Chris: Right. So, yeah conversely, if a disaster happens because the character sat on their hands and did nothing it’s really frustrating and people will hate that character.

Oren: Yeah, I don’t wanna read about that character anymore ’cause they seem like the worst. And even in the one that Bunny talked about, which is the possibility of the protagonist who is sort of following around people who are doing stuff, I’m then left with like, ‘Why isn’t one of them the main character? It feels like they are actually who the story is about, but for some reason you didn’t wanna focus on them? Why not?’

Chris: Yeah, I just did a critique of Revenger and that has, I know that there’s plot plans for them later. But it opens with two sisters and one of them is the viewpoint character but she’s just a bag of nothing. It’s like she’s not even there. And then there’s another sister who is completely driving the story. It’s decided, ‘No, we’re gonna ditch this lame party and we’re gonna go on an adventure’. And it’s just, why are there two of them? Why isn’t there one of them?

Oren: Yeah. I mean, in that case the reason why there’s two of them is because, so the one who actually does things can get captured a ways later and then the rest of the book is about trying to save her. So, I assume that’s supposed to be an arc, it’s just not a good arc.

Chris: I think what we could do instead is combine them and then when she goes on the pirate ship, we can introduce a likable character there that is a later damsel for her to rescue.

Oren: Yeah, I think that would work fine. That book in general just has long periods where the protagonist doesn’t do anything. In the first part it’s because on their initial space journey, they were hired to operate this magical skull that no one ever uses and it does nothing useful ’cause it’s like a communication device in a setting where no one ever talks to each other. So, that’s pretty worthless.

And then after the sister gets kidnapped, there’s a brief period where, now the main character’s doing stuff, but then she gets kidnapped by her dad and has to be like ‘flowers in the attic’ for a while. And then she eventually escapes and we kind of keep going as if that didn’t happen. It’s like, oh well, that was unpleasant. That was a deeply unpleasant few chapters. Moving on. It’s like, I guess she’s very resilient.

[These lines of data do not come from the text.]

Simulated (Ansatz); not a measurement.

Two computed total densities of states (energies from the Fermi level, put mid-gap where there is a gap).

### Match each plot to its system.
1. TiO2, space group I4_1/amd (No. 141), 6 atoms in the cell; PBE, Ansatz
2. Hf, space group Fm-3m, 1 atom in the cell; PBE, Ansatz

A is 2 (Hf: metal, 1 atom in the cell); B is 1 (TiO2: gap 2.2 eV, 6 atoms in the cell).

Chris: We’ve gotta go to torture town.

Oren: Yeah, it’s just really infantilizing. Like, no you can’t do anything. You’re gonna be a child forever. Literally, ’cause we have drugs that do that and it’s like, okay, well this sucks. I don’t like this. Where are we going with this? And the answer is, we’re eventually going to get back to the original plot.

Bunny: We’re going nowhere. We’re going to forget it ever happened.

Oren: Yeah, and it’s just kind of a mess.

Chris: Yeah, I mean that sounds partly like the issue of having a protagonist that just doesn’t have any way to contribute. Right? It’s like when you have a normie who’s surrounded by all these great heroes and you’re like, wait, how do they make a difference as a normie? And we talked about this a bit in our agency episode and it has a variety of solutions. You can give them a special power, is just one of the better ones. Get rid of some of the powerful allies or make them less powerful. Send the protagonist off on their own.

You can create problems that are uniquely tailored for the protagonist’s background or where they come from or other things, but you have to think about how big are those problems? How much of the story are they gonna take up? Because if you have one solution that lasts for multiple problems, that’s the best.

Bunny: I definitely had the character who’s supposedly the main character running around after another character problem with a graphic novel I read recently, which is also a web comic. I think you can read it all for free – called Kochab – which is a gorgeously illustrated, beautiful graphic novel. And man does it need that beautiful drawing because the plot is pretty thin.

Oren: It’s a good thing you’re pretty, web comic.

Bunny: Yeah, web comics should smile more. Again, great art style, I can’t recommend looking at the pretty drawings enough.

Oren: Yeah, it’s very pretty. I’m looking at it right now. It’s like, wow, looks gorgeous.

Bunny: It’s gorgeous, yes. I have a signed copy of the book. It’s very pretty.

Oren: Oh, now they’re kissing. Oh, wow.

Bunny: They do kiss. They do have a smooch. Spoilers! But the plot starts with Sonya, who’s the one in furs and stuff, skiing away from her village. And she goes too deep in the woods and her skis break and she stumbles upon this magical palace. And inside she accidentally awakens Kyra, who’s like a fire spirit. And then the book is mainly about Sonya following Kyra around as Kyra grumpily tidies up the palace. Sonya can’t even get too far from her because she needs to be nearby to stay warm because it’s the icy depths of winter and she can’t even help with the tidying. Kyra just kind of waves and magics the rooms into being nice and tidy.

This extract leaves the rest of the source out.